Up to 60 percent of families in Tajikistan rely on remittances by relatives working as migrant laborers in the Russian Federation.  Meanwhile, eco-tourism is a potential source of income for the mountainous country.  Tajikistan has been trying to boost tourism, introducing academic tourism courses in local universities in 2012 but with little focus on outdoor skills.

Christine Oriol, a French development worker, noticed the lack of experienced trekking guides while working on a trekking guidebook for the region and started a training course.

She has taught a group of young Tajik women crucial outdoor skills, like map reading, pitching tents, getting the stoves going and shouldering heavy backpacks to survive a week out in the Pamir Mountains.

The non-profit organization Women Rockin' Pamirs is a great initiative that aims to train Pamiri women to become a trekking guide in their home mountains, the Tajik Pamirs.

In May, they launched a new website full of information about the project.  They have also started advertising two exciting new trekking expeditions, guided exclusively by female Pamiri guides who have completed their training.  Some of them have already worked on high profile adventures, such as guiding National Geographic explorer Paul Salopek on his Tajikistan stretch of the Out of Eden walk.

WRIP aims to support any activity favoring the emancipation and empowerment of women, through, among other things, exploration, travel and training initiatives in mountain-related professions: primarily in trekking, but also in other trades (mountaineering, climbing, ski touring, cycling and so forth).

Indirectly, the organization is working towards the development of an international framework for mountain professions and the advancement of mountain culture.

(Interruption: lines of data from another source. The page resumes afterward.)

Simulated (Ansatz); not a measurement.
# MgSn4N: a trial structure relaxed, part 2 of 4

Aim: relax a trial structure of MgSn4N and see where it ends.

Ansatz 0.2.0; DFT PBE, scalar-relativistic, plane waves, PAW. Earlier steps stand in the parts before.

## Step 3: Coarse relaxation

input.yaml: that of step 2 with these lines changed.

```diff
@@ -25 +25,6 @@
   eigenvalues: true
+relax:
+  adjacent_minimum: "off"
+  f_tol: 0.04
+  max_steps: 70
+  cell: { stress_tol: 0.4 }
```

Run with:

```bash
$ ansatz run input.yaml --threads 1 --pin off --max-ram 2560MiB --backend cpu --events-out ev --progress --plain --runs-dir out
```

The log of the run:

This year, for the first time, Women Rockin’ Pamirs and its local partner Zanon dar Kuhhoi Pomir organized a one-week summer camp for teenage girls originating from Khorog.  With the help of French and Tajik volunteering mountain guide, geologist and group leaders, 11 teenage girls had the unique opportunity to discover and experience “wild life” in the Pamirs.  Although most of them have known the mountains as they grew up in the Pamirs, most of them were not familiar with trekking/camping experiences (camping, building a fire, etc.), nor technical knowledge of the wildlife (fauna & flora, geology, etc.).